EuroCCP, LCH.Clearnet, the European Multilateral Clearing Facility (EMCF) and SIX Group, the Swiss exchange, have signed up to the plan, which was developed by Traiana, a post-trade group majority-owned by interdealer broker ICAP. The plan, which would involve matching over-the-counter trades in real-time, is currently being tested by a small group of European-based banks.
If taken up by banks, it could deepen the push in Europe to cut costs for post-trade services such as clearing and settlement as fierce competition reshapes the industry. Battles for market share between exchanges, share-trading venues and brokers has eroded profits while the growth of more passive exchange traded funds has also cut the frequency of investors’ share trading. Global reform of derivatives markets is also forcing more OTC trades to be moved on to exchanges.
But at present OTC equity trades, typically equity swaps or contracts-for-difference, are not cleared but settled bilaterally between brokers. That process, sometimes known as the “give up”, requires brokers to put up millions of pounds annually in settlement fees.

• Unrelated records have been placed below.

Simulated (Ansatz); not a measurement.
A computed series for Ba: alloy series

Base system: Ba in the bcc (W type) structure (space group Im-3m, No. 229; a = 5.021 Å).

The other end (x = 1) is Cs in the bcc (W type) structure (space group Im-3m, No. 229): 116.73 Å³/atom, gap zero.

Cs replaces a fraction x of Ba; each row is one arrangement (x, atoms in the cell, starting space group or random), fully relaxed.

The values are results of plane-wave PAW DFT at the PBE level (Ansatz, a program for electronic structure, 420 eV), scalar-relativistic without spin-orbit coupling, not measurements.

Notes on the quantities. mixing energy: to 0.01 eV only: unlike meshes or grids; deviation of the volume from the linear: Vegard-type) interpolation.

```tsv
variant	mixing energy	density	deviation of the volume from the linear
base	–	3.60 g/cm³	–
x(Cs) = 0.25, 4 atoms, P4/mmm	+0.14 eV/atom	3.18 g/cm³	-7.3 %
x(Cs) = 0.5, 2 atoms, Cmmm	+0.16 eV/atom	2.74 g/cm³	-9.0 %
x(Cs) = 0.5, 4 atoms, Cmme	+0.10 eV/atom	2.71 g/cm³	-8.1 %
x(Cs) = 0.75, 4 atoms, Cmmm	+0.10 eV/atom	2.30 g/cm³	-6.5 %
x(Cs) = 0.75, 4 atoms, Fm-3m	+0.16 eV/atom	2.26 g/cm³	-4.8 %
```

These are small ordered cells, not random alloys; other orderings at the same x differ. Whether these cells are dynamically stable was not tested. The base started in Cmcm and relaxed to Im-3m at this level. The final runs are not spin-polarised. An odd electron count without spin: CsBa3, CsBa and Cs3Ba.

Traiana, which acts as messaging hub in other OTC markets, would match a deal, allowing it to be sent to a clearing house. The clearing house could then net customers’ positions, saving on settlement fees. Traiana estimates about 75 per cent of trades could be netted, meaning banks could save up to $3m a year in settlement fees.
The move could force more change on Europe’s post-trade infrastructure. In the five years since the Mifid markets directive mandated competition in equities markets, profits from equities clearing at LCH.Clearnet have fallen 75 per cent.
Many have also agreed to free up access to each other’s clearing houses, a process known as “interoperability”. It allows market participants to net trades between venues, cutting settlement costs.
Roy Saadon, co-founder and head of Europe, Middle East and Africa at Traiana, said his company’s service was “complimentary” to interoperability. “We take the second leg of the trade [the give-up] and are putting it through a clearing house,” he said.
Many are consolidating, with LCH finalising its takeover by the London Stock Exchange last week. In March EuroCCP and EMCF agreed to merge to cut costs, although the deal is subject to regulatory approval. Last December SIX Group bought the clearing operations of its Norwegian counterpart for NKr180m ($32m) to beef up x-clear, its own clearing house.
Traiana’s growing importance as a key market infrastructure provider was underlined in January when seven banks, including Barclays, Citi and JPMorgan, took a 12 per cent stake in a deal that valued Traiana at $300m. The consortium also has an option to buy a further 20 per cent stake from ICAP for up to $82.5m at a later date.